KEY DATA: Confidence: +5.5 points; Expectations: +5.2 points/ Home Prices: +0.3%; Over-Year: +6.2%
IN A NUTSHELL: “Consumers remain exuberant and that bodes well for continued solid spending in the months to come.”
WHAT IT MEANS: Maybe the 4% growth we saw in the second quarter will not be sustained, but that doesn’t mean growth will falter significantly in the near future. The Conference Board reported that its consumer confidence index rose in August to the highest level in nearly eighteen years. The details of the report were generally upbeat. A rising proportion of the respondents think business conditions are good and that it is getting easier to find a job. Actually, it is hard to understand why over twelve percent of the respondents still think jobs are hard to get, but that is a different story. The strong job market, coupled with improving expectations about the ability to find a job fed through into increased belief that income will rise. Still, just over twenty-five percent think they will see their incomes increase in the next six months, which is somewhat disconcerting. It shows that workers may think labor market conditions are strong but they still don’t expect to benefit from that situation. Unfortunately, if workers think their incomes will remain stagnant, they don’t tend to spend more.
With housing sales ebbing, it should not be surprising that the surge in prices is fading as well. The S&P CoreLogic Case-Shiller national home price index rose modestly in June. Over the year, prices are still going up solidly, but it looks like the rate of gain may have peaked. As for metro areas, I guess gambling on housing remains fun as the fastest increase in prices over the year was in Las Vegas. Seattle and San Francisco are not that far behind, but the rise in costs in those two areas seems to moderating.

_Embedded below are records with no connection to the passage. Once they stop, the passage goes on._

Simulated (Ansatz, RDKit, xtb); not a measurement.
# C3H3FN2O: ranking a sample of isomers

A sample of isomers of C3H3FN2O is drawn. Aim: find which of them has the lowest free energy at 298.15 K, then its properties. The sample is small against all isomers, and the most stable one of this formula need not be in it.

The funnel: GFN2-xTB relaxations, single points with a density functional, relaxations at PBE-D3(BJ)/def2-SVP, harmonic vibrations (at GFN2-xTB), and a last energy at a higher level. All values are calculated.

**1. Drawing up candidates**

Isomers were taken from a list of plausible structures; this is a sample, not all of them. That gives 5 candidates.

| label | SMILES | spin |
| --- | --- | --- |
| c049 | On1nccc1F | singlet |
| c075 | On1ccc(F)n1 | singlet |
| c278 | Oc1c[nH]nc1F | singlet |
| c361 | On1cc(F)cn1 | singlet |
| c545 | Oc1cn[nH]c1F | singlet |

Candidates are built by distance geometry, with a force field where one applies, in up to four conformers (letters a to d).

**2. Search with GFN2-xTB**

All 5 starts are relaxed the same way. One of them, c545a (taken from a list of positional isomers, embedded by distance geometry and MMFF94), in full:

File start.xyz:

MARKETS AND FED POLICY IMPLICATIONS: As long as consumers are confident, and they really are right now, they will continue to spend money. So there is little reason to expect that the economy will falter the rest of the year. Something significant would have to happen to put the brakes on growth. But the question remains as to whether strong growth can be sustained. Workers are just not seeing wages rise and now there seems to be a growing trend toward promoting people without any salary bump. Boy, that sounds like a strange way to reward people. Congratulations, you did a great job, you now have more responsibility but your pay is the same. And businesspeople, economists and Fed members wonder why productivity is going nowhere. Do they really think that making people work more for the same pay creates an incentive to work harder? There was always a feedback between wages and productivity. If you worked harder and produced more, your pay increased. So why work harder if you don’t get paid more. Maybe I’m naïve, but I don’t think workers are dumb and are falling for the promotion trick. I think they just start looking for a way out. In any event, the high levels of confidence will likely be read as a positive for the economy. But the fact that relatively few workers think their pay will rise is something that should not be dismissed. It puts a damper on the willingness to spend.